The college football season is winding down, and it looks to be an exciting conclusion. We’ve got Alabama, Oregon, Florida State, TCU, Baylor, Mississippi State and Ohio State all vying for just four playoff spots. How will it turn out? I’m not sure. But I do know there is one way it can turn out that would be very, very bad for the Big 12.
Let’s just get a few things out of the way. The SEC champion is in, no matter who it is. At this point it looks like Alabama and Missouri will play for the SEC championship. Unless Missouri gets there with a third loss the winner of that game is more than likely in the playoff.
The Pac-12 winner is probably in the playoff. That looks more and more like it will be Oregon, but if it is UCLA, Arizona State or Arizona there’s a chance that if they have just two losses they are in. But only Oregon is for sure.
Florida State is in if they win out. That looks pretty likely.
Ok, so if three playoff spots are pretty much spoken for, which of the four remaining teams gets the final playoff spot? I think we can safely eliminate Mississippi State from the list. TCU and Baylor would be co-champions of the Big 12 and Ohio State would be the B1G champion. Mississippi State won’t even be able to claim their own division let alone their conference. Count them out.

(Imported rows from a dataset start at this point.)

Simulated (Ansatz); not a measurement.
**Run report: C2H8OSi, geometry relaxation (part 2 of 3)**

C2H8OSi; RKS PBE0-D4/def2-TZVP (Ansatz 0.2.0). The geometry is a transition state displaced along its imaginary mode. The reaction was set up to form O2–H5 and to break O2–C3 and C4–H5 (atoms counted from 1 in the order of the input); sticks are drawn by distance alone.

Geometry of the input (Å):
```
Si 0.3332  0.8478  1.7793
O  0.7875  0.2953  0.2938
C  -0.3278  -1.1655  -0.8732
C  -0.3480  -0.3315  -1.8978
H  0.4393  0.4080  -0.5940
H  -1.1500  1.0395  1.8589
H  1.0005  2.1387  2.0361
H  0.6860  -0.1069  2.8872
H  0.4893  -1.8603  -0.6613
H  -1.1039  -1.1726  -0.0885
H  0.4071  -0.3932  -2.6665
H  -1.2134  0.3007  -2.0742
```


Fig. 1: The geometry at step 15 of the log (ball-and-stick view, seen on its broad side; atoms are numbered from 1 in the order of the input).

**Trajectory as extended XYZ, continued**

That leaves TCU, Baylor and Ohio State. At this point in the season, the Buckeyes are playing the best football among the three. Wasn’t the case early on however, as they also have the worst loss, a beating at home from Virginia Tech. However, road wins against Michigan State and Minnesota will help, as would a conference championship over Wisconsin. A non-conference road game at Navy is better than anything on Baylor’s resume, and a home game against possible AAC champion Cincinnati is a boost. Maryland and Penn State are also bowl eligible, and both are road wins for the Buckeyes.
TCU is the highest ranked of them currently. They have the home win over Minnesota in non-conference play, but the SMU and Samford games hurt their cause, as does the most recent Kansas game. They also have a road game at Texas coming up that can be tricky. Wins against Kansas State and Oklahoma are impressive, but both came at home. The road win against West Virginia was by a last second field goal.
Baylor has the worst non-conference schedule in the country. It’s just bad. The win against TCU was impressive but at home. The win at Oklahoma was a very good one though. They still have to finish the season against Kansas State, but that one is at home as well. And as West Virginia struggles, that road loss looks worse and worse.
When all is said and done, Ohio State will have had three patsies: Kent State, Illinois and Indiana. TCU will have had five patsies: SMU, Samford, Texas Tech, Kansas and Iowa State. They struggled with one of them. Baylor will have had six patsies: SMU, Northwestern State, Buffalo, Iowa State, Texas Tech and Kansas. There may be 9 teams on Ohio State’s schedule that go to bowl games, depending on if Michigan can get one more win. TCU will have at most 7 if Oklahoma State can win again.
So all in all, Ohio State will have the stronger overall schedule, but TCU and Baylor will have the bigger wins as Oklahoma/Kansas State or TCU/Kansas State/Oklahoma will trump Michigan State/Minnesota. But wait…the Big Ten has something the Big 12 does not- a conference championship.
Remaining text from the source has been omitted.